Have you ever looked at the dashboards in your business intelligence tool and thought….what stunning conclusion am I supposed to see?
I was on an analyst call last week and we got onto a favorite topic: dashboards. The analyst mentioned how she was inundated by dashboard demos -and they keep getting bigger, better, and cooler looking- but that sometimes she looked at them and didn’t know what conclusions she was meant to draw from the visualization. She suggested that perhaps it was her background and that she was missing something, but I agreed as an engineer and software guy that often times I am perplexed by what dashboards are really trying to say to me.
This conundrum is a problem we hear a lot at Oversight, and it reminds me of my favorite story: The Emperor’s New clothes. Most know this story, in which a vain king who cares only for the finest clothing hires two swindlers who sell him a suit of clothing they say is invisible only to those too stupid to see it.
Like the king, many companies spend thousands each year on the coolest analysis technology (or clothes, to tie back to our original analogy) with the most robust dashboards and reporting capabilities, but without a second thought to what they actually need to derive from their analysis. Many are so caught up in having the “latest “BI tools that they are afraid to say the cool graphics aren’t telling them anything.
Yet just because you can make a beautiful chart doesn’t mean that it’s telling you anything. And although things are cooler looking than ever before, the real value is in understanding the story in the data.
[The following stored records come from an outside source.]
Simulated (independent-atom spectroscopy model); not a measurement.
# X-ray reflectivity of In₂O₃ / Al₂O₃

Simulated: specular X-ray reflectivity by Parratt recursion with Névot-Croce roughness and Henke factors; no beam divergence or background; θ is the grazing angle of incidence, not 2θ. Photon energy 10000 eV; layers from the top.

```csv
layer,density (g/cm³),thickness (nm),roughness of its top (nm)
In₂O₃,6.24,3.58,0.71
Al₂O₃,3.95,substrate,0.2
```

I found the chat with the analyst last week particularly apt, because a #1 priority at Oversight is making sure we deliver the insights from our analysis, so our customers know exactly what they should be paying attention to. We recently unveiled our Spend Analysis for T&E, a dashboard portal for our customers that unveil the most problematic areas in their own spending programs. Our T&E insights tell the story of where company dollars are spent so travel managers can strengthen preferred supplier rebates and relationships, negotiate better rates, and influence “problem traveler” behavior.
Instead of our customers looking at data (or data visualizations like dashboards) and trying to understand what the story is, we want to tell it to them, and have it be easy, concise and understandable…just like a Hans Christian Andersen bedtime story.